Campeche Chair
The Campeche chair, a leather or caned sling seat supported by a non-folding cross-frame, was in widespread use in the United States and New Spain in the first half of the nineteenth century.
The Campeche, also called a “Spanish chair” or boutaque, is a leather or caned sling seat supported by a non-folding cross-frame. It had widespread use in the United States and New Spain in the first half of the nineteenth century. The name “Campeche” (or “Campeachy,” a term used by Thomas Jefferson to describe the form) is taken from the Yucatán port city in Mexico, or Bay of Campeche, from which such chairs were shipped to Louisiana. Early nineteenth-century New Orleans cargo manifests title them boutaque, from the Spanish word butaca (armchair). Usually made of mahogany, these chairs are sometimes incorrectly described as being made of Campeche wood or logwood (also bloodwood or palo de tiente), which was imported regularly from the Yucatán to North America for use as a natural dye.
Although it originated in Europe as a variant of the Roman sella curulis (magistrate’s seat), the Hispanic butaca and the joinery methods used in its construction were transferred to the Americas during the Spanish conquest. Reminiscent of indigenous X-frames, the butaca functioned as an acceptable hybrid in the blended society of New Spain, marrying the European design with an innovative reclining back that was practical in tropical plantation culture. Planter’s chairs are a related variant, with arms that fold out for footrests.
In North America, Campeches had an exotic flair, compared to Anglo-American furniture. But in New Orleans, where these chairs were regularly shipped from the Yucatán (probably from the Spanish colonial period onward), they were a normal part of the cultural landscape, reflecting the Latin heritage of many local residents. In January 1818, shortly after his arrival in New Orleans, Benjamin Henry Boneval Latrobe (1764–1820) painted a French Quarter rooftop scene overlooking ships docked along the Mississippi River; both the cigar and the Campeche chair of the gentleman seated at center easily might have been imported by one of the pictured vessels.
Thomas Jefferson received his Campeche as a gift from Thomas Bolling Robertson, the first US representative from Louisiana, who later served as the state’s attorney general and governor. Jefferson found the Campeche so comfortable that he had at least one replicated at the Monticello joinery. Demand for the chairs spread: Campeches appeared in an 1828 Philadelphia cabinetmaker’s trade catalogue and in an 1844 London chair maker’s price book, which copied the popular imports from Spain and Latin America.

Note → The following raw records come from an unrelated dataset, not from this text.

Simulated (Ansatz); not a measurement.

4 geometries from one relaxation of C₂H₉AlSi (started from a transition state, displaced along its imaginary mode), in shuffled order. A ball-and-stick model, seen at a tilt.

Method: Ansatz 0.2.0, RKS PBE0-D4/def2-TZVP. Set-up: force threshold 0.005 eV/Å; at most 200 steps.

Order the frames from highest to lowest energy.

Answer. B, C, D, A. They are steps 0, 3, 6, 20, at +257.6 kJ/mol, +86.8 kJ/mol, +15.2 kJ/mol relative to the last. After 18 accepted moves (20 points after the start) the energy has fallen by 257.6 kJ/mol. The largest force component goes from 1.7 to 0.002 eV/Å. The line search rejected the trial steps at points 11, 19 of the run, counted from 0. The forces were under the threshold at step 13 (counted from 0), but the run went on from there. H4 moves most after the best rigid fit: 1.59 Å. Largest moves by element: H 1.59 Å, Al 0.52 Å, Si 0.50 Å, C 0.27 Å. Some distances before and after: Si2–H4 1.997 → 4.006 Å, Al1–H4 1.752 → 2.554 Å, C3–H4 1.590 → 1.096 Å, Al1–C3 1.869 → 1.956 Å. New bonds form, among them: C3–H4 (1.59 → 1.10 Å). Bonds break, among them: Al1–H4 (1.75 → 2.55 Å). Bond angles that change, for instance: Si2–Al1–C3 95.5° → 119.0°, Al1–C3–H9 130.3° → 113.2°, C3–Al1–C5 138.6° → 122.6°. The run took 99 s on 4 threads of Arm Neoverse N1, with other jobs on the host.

Today, Campeches remain in museum and university collections, including the Louisiana State Museum, Princeton University, and The Metropolitan Museum of Art, where New Orleans merchant James Colles’s intricately inlaid and embossed leather chair is on permanent display in the Henry R. Luce Center. Although the Campeche was pervasive in North America and elsewhere, the chair remains strongly associated with Mexican culture. In the twentieth century Cuban-born designer Clara Porset (1895–1981) celebrated the form as a symbol of Mexican folk tradition, and her designs were shown at the Museum of Modern Art in New York. Former Tulane University architecture professor William Spratling (1900–1967)—well known for his “Spratling y Artesanos” silver designs made in Taxco, Mexico—also produced a line of butaquitos (diminutive armchairs).